A ride on the Streetcar comes with reminders of many of the calls that he's responded to over the years, whether it's a fire at the Tucson Convention Center while a movie was being made or the call to the historic foundation to help preserve the front of the Grill after a devastating fire.
"There are crosses on sidewalks, where there was a bike or a pedestrian or a car wreck, and I know that they didn't make it, but I was on the call," Critchley said. "Some of them are hard, but some of them are great."
Like the nine babies that he's helped deliver. Or the department's partnership with agencies around the world, like the mass casualty exercise that sent some members of Tucson Fire Department to train in Israel.
"We're on the map," he said. "People know Tucson Fire."
The department boasts the highest Insurance Service Office (ISO) ranking for a metro fire department. Critchley said he's proud to know that the department's quality service can make a difference for homeowners and their insurance.
The physical and mental health of firefighters has been a priority for Critchley. He said it's been important for the department to have wellness programs, but there are what he consider more contentions changes that he believes could help as well.

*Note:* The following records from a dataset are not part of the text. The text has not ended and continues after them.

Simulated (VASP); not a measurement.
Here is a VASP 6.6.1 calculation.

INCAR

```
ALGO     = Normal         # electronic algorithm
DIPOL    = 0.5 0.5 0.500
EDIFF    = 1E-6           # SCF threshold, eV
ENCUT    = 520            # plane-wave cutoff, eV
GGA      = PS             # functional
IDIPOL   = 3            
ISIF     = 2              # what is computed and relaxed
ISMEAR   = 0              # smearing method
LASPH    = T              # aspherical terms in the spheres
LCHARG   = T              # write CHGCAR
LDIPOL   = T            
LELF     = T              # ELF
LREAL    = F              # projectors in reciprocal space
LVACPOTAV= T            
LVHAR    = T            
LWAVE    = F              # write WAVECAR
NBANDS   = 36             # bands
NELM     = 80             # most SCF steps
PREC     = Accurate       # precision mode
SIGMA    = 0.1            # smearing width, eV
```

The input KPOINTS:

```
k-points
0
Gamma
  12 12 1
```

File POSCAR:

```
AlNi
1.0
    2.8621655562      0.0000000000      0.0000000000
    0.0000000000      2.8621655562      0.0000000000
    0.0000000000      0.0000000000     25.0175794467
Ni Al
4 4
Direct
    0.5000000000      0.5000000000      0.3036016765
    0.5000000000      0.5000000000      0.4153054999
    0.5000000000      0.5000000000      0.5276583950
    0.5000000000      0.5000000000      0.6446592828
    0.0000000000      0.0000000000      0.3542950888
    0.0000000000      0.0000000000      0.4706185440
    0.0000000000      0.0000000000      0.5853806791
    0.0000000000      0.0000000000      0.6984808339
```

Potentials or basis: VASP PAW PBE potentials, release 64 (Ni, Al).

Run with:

Switching up the schedules or two-crew rescue vehicles would need to be the projects of a future chief, according to Critchley.
He said his next project will be leaving his work family of roughly 750 employees to focus on his much smaller family at home.
"I've had an incredible ride and I'm just one of a long ling of firefighters, Tucson Fire Department employees that are giving back to the community," he said. "It's been nothing I ever dreamed I would do, and now I can't imagine to now have done it."